January 28, 2014

Melanie Manchot at Oriel Davies Gallery, Wales

Melanie Manchot at Oriel Davies Gallery, Wales

Melanie Manchot solo exhibition “Tracer” at Oriel Davies Gallery, Wales.

Exhibition launch: Saturday 01.02.2014 at 3pm-5pm

Melanie Manchot, Tracer, production still (Jak), 2013

Melanie Manchot, winner of the Oriel Davies Open in 2012 for her captivating films Leap after The Great Ecstasy and Dance (All Night) Paris, returns to the Gallery to present stunning new work.

Her new video installation, Tracer, presents a journey that re-frames and choreographs an alternative movement of bodies and cameras through urban and rural landscapes. The film draws attention to how human agency may act upon built environments and questions the authority inherent to architectural form. Through the actions of a group of parkour runners and the structures that support their movements, a reciprocal connection between the individual, the collective and the environment is made.

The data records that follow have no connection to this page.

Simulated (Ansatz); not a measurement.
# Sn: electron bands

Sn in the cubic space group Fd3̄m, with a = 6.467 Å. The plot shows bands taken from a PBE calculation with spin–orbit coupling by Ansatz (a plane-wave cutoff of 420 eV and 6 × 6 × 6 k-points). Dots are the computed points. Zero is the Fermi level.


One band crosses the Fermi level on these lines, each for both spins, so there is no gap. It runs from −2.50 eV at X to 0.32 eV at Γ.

Filmed in continuous tracking and panning shots the camera observes the parkourists as they investigate each space for its potential to yield particular forms of physical engagement. The use of long, slow sequences and pulled back views intends to remind the viewer of the ever-present position of surveillance within the public sphere. The deliberately detached point of observation and the perceived sense of authority it instils is juxtaposed with close ups, focusing on moments of connection between bodies, both human and architectural. Filmed mostly at dusk and dawn, the work posits a view of the city on the margin of regular time, which the parkourists occupy like a sub-cultural tribe, a pack.

The film’s interest in parkour focuses on how it functions as a non-competitive discipline or practice. Also referred to as the ‘art of displacement’, parkour aims to change the perception of urban space and questions our ability to place and move our bodies in relation to structures that define our environments. Parkour is practiced as a state of mind rather than a set of actions, and is about overcoming and adapting to mental and emotional obstacles as well as physical barriers.

Via the practice of parkour, Tracer opens up potentialities for re-thinking movement and flow in urban space. Working along a predefined route for the duration of the year, the parkour runners actively reject any differentiation between public and private space. As they explore each new territory they are breaking patterns and accepted codes, enacting de Certeau’s distinction between strategy and tactics, between authority and the individual within everyday life.

It is in the relation between the movement of the camera and that of the parkour runners that Tracer aims to present a performativity of space and our own potential choreographies within this.